These are my notes for Release It: Design and Deploy Production-Ready Software 2nd Edition by Michael T. Nygard.
I’m not sure how I found this book but it is likely from a search for SRE books. The fact that I’ve been reading this book on and off for about 8 months says two things:
- I enjoyed the book enough to keep reading it - otherwise I would have stopped
- It started to feel a little less relevant to my job as my SRE responsibilities ramped up
Overall, the book was enjoyable to read and a good balance between information density and understandability. The case studies were quite enjoyable!
The main things I learned about were system design patterns, circuit breakers, bulkheads, backpressure, deceleration zones, leaky bucket, governors, multihoming, load balancing, and canary deploys.
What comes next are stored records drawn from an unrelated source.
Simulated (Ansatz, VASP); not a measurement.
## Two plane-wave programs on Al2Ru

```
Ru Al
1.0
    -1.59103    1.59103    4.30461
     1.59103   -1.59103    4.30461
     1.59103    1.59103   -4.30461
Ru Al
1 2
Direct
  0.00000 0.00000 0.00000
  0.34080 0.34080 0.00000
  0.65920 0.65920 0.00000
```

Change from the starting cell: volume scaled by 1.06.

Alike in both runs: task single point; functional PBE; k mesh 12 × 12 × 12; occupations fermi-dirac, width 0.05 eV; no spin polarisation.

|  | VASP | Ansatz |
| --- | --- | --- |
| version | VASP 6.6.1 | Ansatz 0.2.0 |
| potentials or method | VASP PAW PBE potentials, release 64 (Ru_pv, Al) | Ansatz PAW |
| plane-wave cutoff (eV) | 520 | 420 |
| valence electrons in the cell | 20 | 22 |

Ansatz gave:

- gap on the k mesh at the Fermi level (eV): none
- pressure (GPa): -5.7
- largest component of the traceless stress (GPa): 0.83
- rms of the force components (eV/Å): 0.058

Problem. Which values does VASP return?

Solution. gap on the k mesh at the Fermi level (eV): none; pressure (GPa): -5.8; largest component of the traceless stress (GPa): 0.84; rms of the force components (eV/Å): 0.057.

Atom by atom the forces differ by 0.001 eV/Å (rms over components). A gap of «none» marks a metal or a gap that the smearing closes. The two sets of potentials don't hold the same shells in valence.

I made a list of all the books in the bibliography here: openlibrary.org/people/raybb/lists/OL200793L
Some things from the book:
- “The major dangers to your system’s longevity are memory leaks and data growth. Both kinds of sludge will kill your system in production. Both are rarely caught during testing.”
- “Just as auto engineers create crumple zones—areas designed to protect passengers by failing first—you can create safe failure modes that contain the damage and protect the rest of the system.”
- “Once established, a TCP connection can exist for days without a single packet being sent by either side.”
- “Every integration point will eventually fail in some way, and you need to be prepared for that failure.”
- “Partitioning servers with Bulkheads,, can prevent chain reactions from taking out the entire service—though they won’t help the callers of whichever partition does go down. Use Circuit Breaker on the calling side for that.”
- “It would be wonderful if there was a way to keep things in the session (therefore in memory) when memory is plentiful but automatically be more frugal when memory is tight. Good news! Most language runtimes let you do exactly that with weak references.”
- “some servers are handling more than a million concurrent connections”
- “If you’re dealing with vendor code, it may also be worth some time beating them up for a better client library.”
- “Any special offer meant for a group of 10,000 users is guaranteed to attract millions. The community of networked bargain hunters can detect and share a reusable coupon code in milliseconds.”
- “For service providers, use Handshaking and Backpressure to inform callers to throttle back on the requests. Also consider Bulkheads to reserve capacity for high-priority callers of critical services.”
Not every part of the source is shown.